Question About K-Means

Kam36

New Member
#1
I'm currently working on a project that looks at clustering retail stores on the bases of their Sales performance by item class.
Items that are sold in these retail stores are classified across 18 groupings.
In short, I'm looking at clustering stores that share similar sales patterns across these classes.
I have been looking into using a K-means Clustering Algorithm, but I'm not sure if I should use Principal Component Analysis (PCA) to reduce my variables into 2-5, as opposed to 18.
The research I have done has been giving me mixed results, and I have not been able to find anything specific. After clustering stores with PCA as well as without, my results vary greatly. Also, I am not sure what the best way is of evaluating my results...How can I tell which process is giving me the best result?
 
#2
Hehe I ran into this on a midterm take home project once.

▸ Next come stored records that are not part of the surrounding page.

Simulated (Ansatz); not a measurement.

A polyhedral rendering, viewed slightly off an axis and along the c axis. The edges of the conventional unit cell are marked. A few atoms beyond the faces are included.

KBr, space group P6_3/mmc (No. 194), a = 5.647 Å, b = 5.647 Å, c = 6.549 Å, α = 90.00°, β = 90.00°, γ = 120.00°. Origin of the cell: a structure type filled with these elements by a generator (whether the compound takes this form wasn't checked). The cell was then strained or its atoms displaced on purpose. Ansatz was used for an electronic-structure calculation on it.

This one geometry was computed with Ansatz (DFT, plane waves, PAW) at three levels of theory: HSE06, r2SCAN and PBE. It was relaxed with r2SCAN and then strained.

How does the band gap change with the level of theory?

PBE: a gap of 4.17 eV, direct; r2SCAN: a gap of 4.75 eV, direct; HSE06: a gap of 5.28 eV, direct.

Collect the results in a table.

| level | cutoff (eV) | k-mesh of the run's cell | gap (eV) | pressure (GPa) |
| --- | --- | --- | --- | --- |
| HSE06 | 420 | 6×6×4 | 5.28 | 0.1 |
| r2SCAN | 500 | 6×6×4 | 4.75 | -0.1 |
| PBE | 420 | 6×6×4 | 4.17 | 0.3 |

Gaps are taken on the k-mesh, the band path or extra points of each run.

There is a really good chance that the reason your kmean results vary wildly on the PC and natural variable values is because the PC are standardized and you didn't standardize the natural observations.

I had a situation where I ran kmeans on the full PC projections and on the natural observations and I was getting wildly different results. I thought: why should this be if PC are just rotations in space? When I thought to standardize the natural variables I had my answer.
 

Kam36

New Member
#3
I had no idea!!! Your point was VERY helpful!!

I've been using % of total Sales instead of the actual sales, since I don't want Larger volume stores to be clustered together...So for example, Store X sells 5 products of class 1, 2 products of class 2 and 3 products of class 3....In my dataset, i've turned it into "50% of product 1, 20% of product 2 and 30% of product 3".
If I standardize the actual dollar amounts, will it be essentially doing the same thing? Or will it standardize it by Product?


Hehe I ran into this on a midterm take home project once.

There is a really good chance that the reason your kmean results vary wildly on the PC and natural variable values is because the PC are standardized and you didn't standardize the natural observations.

I had a situation where I ran kmeans on the full PC projections and on the natural observations and I was getting wildly different results. I thought: why should this be if PC are just rotations in space? When I thought to standardize the natural variables I had my answer.
 
#4
Well point one is you don't ~have~ to standardized to use PCA. It is just that by default it is occasionally done. You can do it without the standardization and repeat to see if it was the issue.

But whether you should standardize is still a question to consider.

So all your variables are total sales in Product A through Z or are there other types of measurements in there too? Interesting. I dont have an answer.
 
Last edited:

Kam36

New Member
#5
So running PCA Doesn't always standardize the dataset?
The only type of measurement i'm using is Sales by Category.
As to standardizing the dataset, do you suggest doing it? As mentioned before in my previous post, i'm worried that large volumes will be clustered together....I'm more interested in clustering stores that have similar sales patterns, as opposed to clustering stores with large sales volumes together.
Do you have any ideas or suggestions as to how I should continue?
Thanks!!

Well point one is you don't ~have~ to standardized to use PCA. It is just that by default it is occasionally done.

But whether you should standardize is still a question to consider.

So all your variables are total sales in Product A through Z or are there other types of measurements in there too? Interesting. I dont have an answer.